Parser Performance Question

songmaster has asked for the wisdom of the Perl Monks concerning the following question:

I have a Perl parser for a technical language (details of which are unimportant here). The parser is handed a text file which is of the order of 400KB or larger, read in as a single scalar (which takes a fraction of a second). The parser puts the string into $_ and then uses a series of constructs like those below:

    if (m/\G menu \s* \( \s* $RXstr \s* \) \s* \{/oxgc) {
        my $name = $1;
        parse_menu($name);
    }
    elsif (m/\G driver \s* \( \s* $RXstr \s* \)/oxgc) {
        my $name = $1;
        parse_driver($name);
    }
[download]

The $RXstr used above is defined as:

our $RXname =  qr/ [a-zA-Z0-9_\-:.\[\]<>;]+ /x;
our $RXhex =   qr/ (?: 0 [xX] [0-9A-Fa-f]+ ) /x;
our $RXoct =   qr/ 0 [0-7]* /x;
our $RXuint =  qr/ [0-9]+ /x;
our $RXint =   qr/ -? $RXuint /ox;
our $RXuintx = qr/ ( $RXhex | $RXoct | $RXuint ) /ox;
our $RXintx =  qr/ ( $RXhex | $RXoct | $RXint ) /ox;
our $RXnum =   qr/ -? (?: [0-9]+ | [0-9]* \. [0-9]+ ) (?: [eE] [-+]? [
+0-9]+ )? /x;
our $RXdqs =   qr/ " (?: [^"] | \\" )* " /x;
our $RXstr =   qr/ ( $RXname | $RXnum | $RXdqs ) /ox;
[download]

The individual parse_menu() and parse_driver() routines called in the first code segment above continue parsing from where the previous match succeeded using similar constructs.
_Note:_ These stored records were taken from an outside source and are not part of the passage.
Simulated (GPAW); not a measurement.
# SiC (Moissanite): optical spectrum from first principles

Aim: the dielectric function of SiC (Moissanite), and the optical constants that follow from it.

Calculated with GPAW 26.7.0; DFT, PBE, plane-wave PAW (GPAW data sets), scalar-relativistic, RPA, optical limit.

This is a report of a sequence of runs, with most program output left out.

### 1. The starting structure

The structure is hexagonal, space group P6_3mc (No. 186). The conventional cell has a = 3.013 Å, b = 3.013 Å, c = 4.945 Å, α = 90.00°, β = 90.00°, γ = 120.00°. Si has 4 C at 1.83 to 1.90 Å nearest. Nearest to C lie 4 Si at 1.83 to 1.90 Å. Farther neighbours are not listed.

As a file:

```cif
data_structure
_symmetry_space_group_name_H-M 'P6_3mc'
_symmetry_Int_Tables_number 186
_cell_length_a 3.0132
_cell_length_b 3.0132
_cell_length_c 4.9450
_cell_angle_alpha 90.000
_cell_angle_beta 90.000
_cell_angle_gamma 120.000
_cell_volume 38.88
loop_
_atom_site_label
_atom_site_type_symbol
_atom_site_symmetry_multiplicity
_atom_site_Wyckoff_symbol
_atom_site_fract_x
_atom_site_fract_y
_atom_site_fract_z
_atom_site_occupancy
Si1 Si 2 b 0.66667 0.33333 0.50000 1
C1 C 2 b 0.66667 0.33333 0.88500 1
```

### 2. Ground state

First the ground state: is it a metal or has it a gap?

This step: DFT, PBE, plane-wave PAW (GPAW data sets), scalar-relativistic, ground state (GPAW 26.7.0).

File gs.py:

This works fine and performs well on Perl versions up until Perl 5.20. Here are some results from running this program under 3 different versions of Perl, measured on MacOS but the regression has been reported on Debian and Ubuntu:

woz$ perlbrew use 5.18.0
woz$ time perl -CSD registerRecordDeviceDriver.pl softIoc.dbd

real    0m0.461s
user    0m0.380s
sys     0m0.020s
woz$ perlbrew use 5.20.0
woz$ time perl -CSD registerRecordDeviceDriver.pl softIoc.dbd

real    0m14.656s
user    0m13.548s
sys     0m0.075s
woz$ perlbrew use 5.24.1
woz$ time perl -CSD registerRecordDeviceDriver.pl softIoc.dbd

real    0m9.518s
user    0m8.977s
sys     0m0.044s
[download]

Using NYTProf I have profiled the code and the additional time in the later Perl versions is all attributable to the Parser::CORE:match (opcode). It calculates there are 99062 calls to that opcode in that time period for this particular 406KB input file, spread across 9 separate routines in the parser.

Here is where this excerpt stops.